Text of Past Commencement Addresses

Graduate Ceremony: Garry Wills, May 10, 2008

Garry Wills is a scholar and journalist and recipient of numerous awards including the Pulitzer Prize.

Wills address is also available for download in MSWORD.

There is also audio of Garry Wills' address to the Graduate ceremony.

The Text:

It is good to be back in Connecticut.  I used to live near here, in Wallingford.  My wife and my first child were born in Meriden, as was our favorite singer, Rosa Ponselle.  Hartford is for me the intellectual capital of America because Mark Twain lived here, that fount of wisdom. 

When people like Senator McCain tell us that America is, by constitutional mandate, a Christian country, I remember Twain’s response to his friend Andrew Carnegie when Carnegie said that whether you like it or not, America is a Christian country. 

Twain’s reply was “I know that, Andrew, but so is hell – and we do not boast about that.”

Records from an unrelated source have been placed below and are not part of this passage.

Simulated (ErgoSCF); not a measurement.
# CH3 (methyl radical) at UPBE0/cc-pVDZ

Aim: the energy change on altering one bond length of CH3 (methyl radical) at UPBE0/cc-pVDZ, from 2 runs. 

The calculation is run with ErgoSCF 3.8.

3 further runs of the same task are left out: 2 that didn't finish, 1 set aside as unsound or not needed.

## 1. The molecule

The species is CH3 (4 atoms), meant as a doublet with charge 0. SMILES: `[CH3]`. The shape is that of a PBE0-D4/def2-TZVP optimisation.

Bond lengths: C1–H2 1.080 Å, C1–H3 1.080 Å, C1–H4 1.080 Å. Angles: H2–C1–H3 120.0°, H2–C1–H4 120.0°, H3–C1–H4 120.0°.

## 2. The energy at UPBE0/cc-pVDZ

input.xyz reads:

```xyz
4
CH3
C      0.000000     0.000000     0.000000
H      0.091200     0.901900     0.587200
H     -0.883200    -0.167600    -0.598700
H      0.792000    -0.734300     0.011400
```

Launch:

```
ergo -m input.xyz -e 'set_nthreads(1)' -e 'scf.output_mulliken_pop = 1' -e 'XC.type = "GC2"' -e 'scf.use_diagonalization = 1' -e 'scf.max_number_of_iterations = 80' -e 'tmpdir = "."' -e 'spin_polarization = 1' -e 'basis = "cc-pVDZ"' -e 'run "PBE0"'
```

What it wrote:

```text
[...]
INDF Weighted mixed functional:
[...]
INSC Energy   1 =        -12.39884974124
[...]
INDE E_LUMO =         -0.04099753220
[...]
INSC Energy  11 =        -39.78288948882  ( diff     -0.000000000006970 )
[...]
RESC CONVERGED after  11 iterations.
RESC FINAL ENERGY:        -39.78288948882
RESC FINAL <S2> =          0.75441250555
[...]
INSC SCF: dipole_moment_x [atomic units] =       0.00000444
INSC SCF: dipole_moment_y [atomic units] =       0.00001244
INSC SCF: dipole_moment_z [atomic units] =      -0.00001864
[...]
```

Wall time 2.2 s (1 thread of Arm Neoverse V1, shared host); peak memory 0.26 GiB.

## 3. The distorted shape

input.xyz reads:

Looking at  these graduates on their important day, I want  to express my sincere and deep admiration for the complex, laborious, multiply-interwoven achievements that this event represents -- my congratulations to the hard-working students, the hard-sacrificing parents, and the hard-driving teachers who have forged this conjoint  miracle of large-scale education. 

None of this happens easily or of itself.  It reflects planning, tradition, innovation, discipline, and investment.  You students have invested much of your young life in this enterprise.  Society has invested many of its resources – intellectual as well as financial – in your rise toward new opportunities and responsibilities. 

This has been your privilege and it now becomes your challenge.  What will you do with the tools you have acquired?

It may seem that you have closed a chapter, but you haven’t. That you have got your education, but you haven’t.  You might think that you have mastered the past and can now look just to the future; but that is not true. 

It is true that you have drawn on accumulations of past knowledge.  But knowing is not a lump of accumulated data.  It is a process; and it never ends without ceasing to be knowledge. It must be renewed and expanded in order to exist at all. 

If you do not keep up your knowing, you cease to know.  Your teachers have failed you, and you have failed yourselves, if you think the education process is ended, if you do not go on learning, testing what you know, expanding what you know, refining, deepening, exploring.

You have not mastered the past.  None of us has.  You cannot leave it behind.

There is a parable of this in Milan Kundera’s novel, The Unbearable Lightness  of Being.  Young people in the Czech republic, during the Soviet invasion of their country in 1968, tried to confuse the invaders by tearing down direction and name signs on roads, towns, streets, train and bus stations.  In effect, they effaced their country in order to preserve it. 

But years later the lovers in the book try to go  back to a Spa town they enjoyed early in their relationship. 

The occupiers have renamed everything and now the lovers are the ones disoriented, wrenched from their earlier associations, confused about their bearings.  Kundera says that “the past they had gone there to find had been confiscated.”

They had to flee the place in dismay.  By not maintaining a continuity with their past, building on it, they had irretrievably lost it, and that muddied   their present and their future.

Ask yourself who are the most interesting people you know around you in  your daily life.  Odds are they are the ones still learning, still curious, still seeking.  I just went to the 96th birthday of the oral historian Studs Terkel, who says that curiosity is what keeps him going. 

Referring to the old adage that curiosity killed the cat, he said he wants his tombstone to read, “Curiosity did not kill this cat.”

One of the more interesting friends I had  was the libertarian autodidact Karl Hess, who used to write Barry Goldwater’s speeches.  We were arrested together during a demonstration against the Vietnam War, and we spent a night in the same jail cell. 

I had with me my Greek New Testament. He asked why.  I said that I read it every day, and it is the most influential book in Western culture.  Yes, he said, but why in Greek?  I said, of course, that it was written in that language  -- but also that  the most economical intellectual investment one can make is in learning Greek. 

If you are interested in epic, lyric, drama, oratory, history, philosophy, or constitutional theory, you are constantly going to come across references to Homer, Sappho, Demosthenes, Thucydides, Plato or Aristotle, who began it all, and it is best to check these sources in the original.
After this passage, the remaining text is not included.